We're talking about serious ethical violations in a field of research. I submit that reputation is all-important when you're probing the unknown, especially so in a field with few researchers. You have only to consider the Levy, Soal and Sargent fraud cases to understand that parapsychologists share my view. These researchers lost their positions and careers, and all their data was considered off-limits to later researchers.

Sargent's case is particularly troubling, since it involved speculations of fraud without convincing evidence. Even a strong whiff of fraud may be enough to ruin one's career, but that's life in the real world. No responsible researcher wants to build on a foundation that might be unstable.

Doug
 
My take on the interview and the personal criticisms about Jacobs in this thread. Most of which - as usual - have nothing to do with the interview.

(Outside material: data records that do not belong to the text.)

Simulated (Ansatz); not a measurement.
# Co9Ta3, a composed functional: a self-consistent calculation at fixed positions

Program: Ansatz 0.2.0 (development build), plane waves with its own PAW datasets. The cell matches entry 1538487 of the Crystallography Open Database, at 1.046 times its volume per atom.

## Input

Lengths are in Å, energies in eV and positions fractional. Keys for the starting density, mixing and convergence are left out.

- That's not the perspective of someone intentionally falsifying research or someone who wants to get away with "shoddy" methods.

- He goes on to give valid possibilities why many shy away from the area.

- He goes on to give clear and valid responses to each question.

Okay. Now that I've read it I can say that the man has more valid points than any of the criticisms I've seen in this thread. I wish greatly that people had commented about what was in the interview rather than bringing up all sorts of peripheral stuff to try and support their own preconceptions.

Well, it wasn't to try to support my own preconceptions: I had none, because I've never encountered Jacobs before. I agree with David's comment, and the info that Doug supplied has cast significant doubts on Jacobs--not only in respect of Woods', but several other people's cases. Appears to me that at some point, though he can say the right sort of words to sound objective, his objectivity could well have become compromised.
 
Great! I only wish he and Jeff Ritzmann would restore their podcasts with Emma Woods, Carol Rainey and other people with knowledge of the AA controversy. I listened to many of them years ago but haven't been able to locate them in my more recent research. I hope they're not gone for good.

Doug
they are hard to find, but out there. I think he went too far with his Jacobs attacks... he brought some wacky ideas into the story... muddied the waters.
 
I wish greatly that people had commented about what was in the interview rather than bringing up all sorts of peripheral stuff to try and support their own preconceptions.

I kinda think all this Emma Woods stuff is fair game. seems like everyone's looking at both sides.
 
I kinda think all this Emma Woods stuff is fair game. seems like everyone's looking at both sides.
Hmm . . .I can't say that I think of it as not "fair." But I don't see everyone looking at all sides. Fair or not, I see people trotting out the blocks they have used to build their preconceptions. To some degree we all do that, however many seem to do it to the exclusion of open-mindedness. And as I mentioned, the common approach that a person wasn't credible in one experiencing means they're more likely to not be credible in others is often false. Of course such "black and white" approaches are easier Given Jacobs desire for more academic involvement in abduction research, that approach is even more misplaced.

That said, much of my take is also based on my preferences for discussing what's on the table - in this case the interview. Had the thread been one debating abduction research or even Jacobs work in general, I wouldn't have the same take.